At this point the page load time had slowed to about 2 seconds. Additionally, the database would crash and need to be rebooted every few minutes. I had to take the site down and rewrite it in a panic.

The New (Current) System

Working off a giant data set is something that should be avoided whenever possible. Therefore, there are now several tables that allow me to creatively work around doing things directly to the questions/answers table.

The Active Pile

There is a table called "active_questions". This table contains all the questions that have been asked or re-activated in the last 24 hours. This table usually contains around 600 entries at any given moment, last I checked. This table contains just the question ID#'s of active questions and a few other bits of interesting information such as the number of answers the question has, the user who asked it, the language it was asked in, and the time it was last activated or asked. This entry is deleted once it is more than 24 hours old. However the question itself is not deleted.

When you load the Answer page, the question you receive is coming from this table. The text of the question still comes from the questions table, however the full questions table is indexed against the question ID# so looking that up is not a big deal in terms of page load time. If you understand SQL, you know indexes are magical. If you do not understand SQL, then understand this: indexes are magical.

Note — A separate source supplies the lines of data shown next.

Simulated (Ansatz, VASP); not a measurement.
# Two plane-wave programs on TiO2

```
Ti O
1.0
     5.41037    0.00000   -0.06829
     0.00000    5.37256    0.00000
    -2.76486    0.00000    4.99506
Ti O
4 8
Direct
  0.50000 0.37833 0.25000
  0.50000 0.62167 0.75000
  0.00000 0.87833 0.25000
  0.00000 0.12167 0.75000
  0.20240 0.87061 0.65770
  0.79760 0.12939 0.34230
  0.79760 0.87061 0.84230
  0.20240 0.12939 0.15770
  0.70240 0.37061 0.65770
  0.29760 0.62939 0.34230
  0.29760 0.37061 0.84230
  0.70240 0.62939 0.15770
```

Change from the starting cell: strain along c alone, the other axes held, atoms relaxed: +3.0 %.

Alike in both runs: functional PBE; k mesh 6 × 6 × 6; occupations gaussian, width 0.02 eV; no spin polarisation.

However, selecting a question randomly and checking to see if you already answered it is still a bit slow. So there are a few more optimizations...

The Question Plate

As I said earlier, the way SQL picks a random row out of a table is to shuffle the order of a whole table and then pick the first row. This is stupid slow for 1 row. It also seems silly if I need to do this many times one after another. So there is a table called "question_plate". What I do instead is just get the last 100 questions in the active_questions table and return them. No random ordering. Once the rows are received, they are randomly ordered by PHP and are inserted into the question_plate table along with your user ID# attached to them. This is your personal queue of randomly ordered questions. You may notice the page load is a bit slow once in a while, but just slightly.

After this point, each time you load the page, the next question in your queue is pulled out and fetched from the questions table. This is a nearly instantaneous operation (because of the index on the question ID#). Your queue is cleared and restocked after every few minutes or when you run out of questions in your queue. Those page loads are slightly slower than the others, but not really noticeable.

The Question Acknowledgement

The last bit of information is in a table called question_ack. This table contains a list of question ID#'s paired with user ID#'s. This list indicates the questions that you have "acknowledged". This means you have either answered the question or pressed the "Skip Forever" button.

When a question is pulled from the active_questions table to put in your queue, it is checked against the question_ack table. If an entry exists that corresponds to you and that question, it is ignored. Also, once an entry is pulled out of the queue, it is checked again. This prevents bugs such as if you have to browsers open and are answering questions in both. Imagine if you left your browser open on question #123456 and you opened a new browser and after a while your queue was restocked. Then when you got to #123456 in your second browser and answered it, then go back and answer it in the old browser, that would be a problem because you've answered the same question twice. This prevents that.

That's pretty much it. Now you have instant page loads instead of 5-second-long page load times. I hope I didn't put you to sleep too much.